The Extent of the Crimes
The ICC’s preliminary examinations are based on evidence of mass arrests, torture, and summary executions committed systematically and repeatedly by security forces, resulting in thousands of deaths and disappearances. A UN report found evidence that detainees in military custody were denied food and water and, as a result, died on a daily basis. Research by Amnesty International reported that more than 7,000 men and boys died in military detention between 2011 and 2015 due to this abhorrent treatment.

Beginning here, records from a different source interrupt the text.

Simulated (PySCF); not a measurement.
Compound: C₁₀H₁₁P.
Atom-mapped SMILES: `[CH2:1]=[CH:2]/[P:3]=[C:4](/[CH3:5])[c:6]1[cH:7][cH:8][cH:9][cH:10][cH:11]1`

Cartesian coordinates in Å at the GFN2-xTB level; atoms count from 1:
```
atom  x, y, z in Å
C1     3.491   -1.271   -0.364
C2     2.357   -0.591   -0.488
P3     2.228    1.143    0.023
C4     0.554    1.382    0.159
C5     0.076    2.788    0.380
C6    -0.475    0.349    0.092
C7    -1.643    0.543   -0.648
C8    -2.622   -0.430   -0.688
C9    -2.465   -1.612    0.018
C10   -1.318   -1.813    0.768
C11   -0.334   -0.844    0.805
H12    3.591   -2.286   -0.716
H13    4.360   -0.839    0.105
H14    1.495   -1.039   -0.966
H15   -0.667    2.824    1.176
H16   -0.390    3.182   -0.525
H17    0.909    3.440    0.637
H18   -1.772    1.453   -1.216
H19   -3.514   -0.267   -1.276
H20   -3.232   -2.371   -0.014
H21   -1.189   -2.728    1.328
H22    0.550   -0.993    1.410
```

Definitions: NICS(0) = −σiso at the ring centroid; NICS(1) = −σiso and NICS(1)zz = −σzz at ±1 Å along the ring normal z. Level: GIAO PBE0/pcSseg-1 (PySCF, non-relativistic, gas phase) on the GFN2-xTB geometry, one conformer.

The ICC Prosecutor will only open investigations if Nigeria is unwilling or unable to do so domestically. The scale of the crimes alone will test the ability of Nigeria’s criminal justice system, which already struggles to ensure due process. According to the National Human Rights Commission, 35,889 people in prison are awaiting trial, or 70% of the prison population. These figures do not include thousands of suspected Boko Haram fighters, who are detained by the military. Nigeria’s international partners have pledged their assistance to help investigate and prosecute these suspects, but military violations do not appear to be on the agenda. Nigeria would need to devote significant resources to investigating military crimes committed over several years, across three states, when witnesses are likely to be among 2.3 million displaced people. The chances of the justice system being able to handle such investigations in the near- to medium-term are slim.
The Military’s Failures
The second problem is that investigations will force a re-assessment of the military’s crimes. The horror inspired by Boko Haram’s abuses has led some to rationalize military violations as the ‘excesses’ of over-zealous soldiers, doing ‘whatever it takes’ to defeat an existential threat. But the military’s violations are not an unfortunate and unintended consequence of its determination to win the war. Such euphemisms are deeply misleading. They call to mind soldiers, in the heat of battle, using disproportionate force in a firefight. In fact, the crimes being considered by the ICC occurred outside of battle, when there was no threat to person or property.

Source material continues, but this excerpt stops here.